Wednesday, April 1, 2015

We'd Already Paid - And They Stole It from US In Plain Sight  (Dissent Manufactured?)  Presidents, Bankers, the Neo-Cold War and the World Bank



Americans have no idea, in general, about how rich the rich have actually gotten to be on their dime. Tax breaks, enormous tax cuts, writeoffs on all their expenses (with commensurate increases for the lower classes to make up that difference), and fraud have immeasureably enriched those who were already rich. And flowed down to those scoundrels making them richer.

It's a proper tale for Charles Dickens in the 21st century.

Nicholas Nickleby comes immediately to mind.

"The world already knows what sort of man I am. You cannot stain a black coat."
Although A Tale of Two Cities is not far behind.

Having transformed New York and London, the wealthy are increasingly pursuing new havens. Miami is luring Argentinians, Brazilians, Chinese, Russians and French, some of whom seek refuge from political instability and higher taxes at home. The purchases go beyond the appeal of haute logos:  Owning an asset priced in dollars can protect fortunes from the shrunken values of euros, pesos and rubles.

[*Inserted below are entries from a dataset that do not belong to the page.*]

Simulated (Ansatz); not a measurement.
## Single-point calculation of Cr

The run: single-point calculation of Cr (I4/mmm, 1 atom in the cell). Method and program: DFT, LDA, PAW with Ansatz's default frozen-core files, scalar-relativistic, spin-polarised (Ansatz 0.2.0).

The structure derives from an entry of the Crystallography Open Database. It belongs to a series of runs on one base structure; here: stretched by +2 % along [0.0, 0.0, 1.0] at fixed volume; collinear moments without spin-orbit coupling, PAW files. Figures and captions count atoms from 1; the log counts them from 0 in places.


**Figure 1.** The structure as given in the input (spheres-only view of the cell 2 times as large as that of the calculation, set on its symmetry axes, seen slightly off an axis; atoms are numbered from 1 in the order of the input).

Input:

So, the country's wealth is transferred before our eyes to those more clever and connected. With little regard for legalities. Or empathy.

The American People Are Clueless:  Why Income Inequality Is So Much Worse Than We Realize (Scientific American)

The average American believes that the richest fifth own 59% of the wealth and that the bottom 40% own 9%. The reality is strikingly different. The top 20% of US households own more than 84% of the wealth, and the bottom 40% combine for a paltry 0.3%. The Walton family, for example, has more wealth than 42% of American families combined.

America’s Super-Rich Are the Real Loafers

While poverty declined in the early years of welfare reform when the economy boomed and jobs were plentiful, it began growing in 2000. By 2012 it exceeded its level in 1996, when welfare ended.


Chossudovsky notes that progressive, left-wing, and anti-war groups have endorsed the “war on terror” and uncritically accept the official 9/11 story, which provides the basis for Washington’s wars.

Having accepted the lies, there is no basis for protest. Thus its absence.



Nomi Prins may be the toughest negotiator around. I think we need her to run for office.

I'd vote for her.


Presidents, Bankers, the Neo-Cold War and the World Bank

Nomi Prins

March 23, 2015

At first glance, the neo-Cold War between the US and its post WWII European Allies vs. Russia over the Ukraine, and the stonewalling of Greece by the Troika might appear to have little in common. Yet both are manifestations of a political-military-financial power play that began during the first Cold War. Behind the bravado of today’s sanctions and austerity measures lies the decision-making alliance that private bankers enjoy in conjunction with government and multinational entries like NATO and the World Bank.

It is President Obama’s foreign policy to back the Ukraine against Russia; in 1958, it was the Eisenhower Doctrine that protected Lebanon from a Soviet threat. For President Truman, the Marshall Plan arose partly to guard Greece (and other US allies) from Communism, but it also had lasting economic implications. The alignment of political leaders and key bankers was more personal back then, but the implications were similar to the present day. US military might protected its major trading partners, which in turn, did business with US banks. One power reinforced the other. Today, the ECB’s QE program funds swanky Frankfurt headquarters and prioritizes Germany's super-bank, Deutschebank and its bond investors above Greece’s future.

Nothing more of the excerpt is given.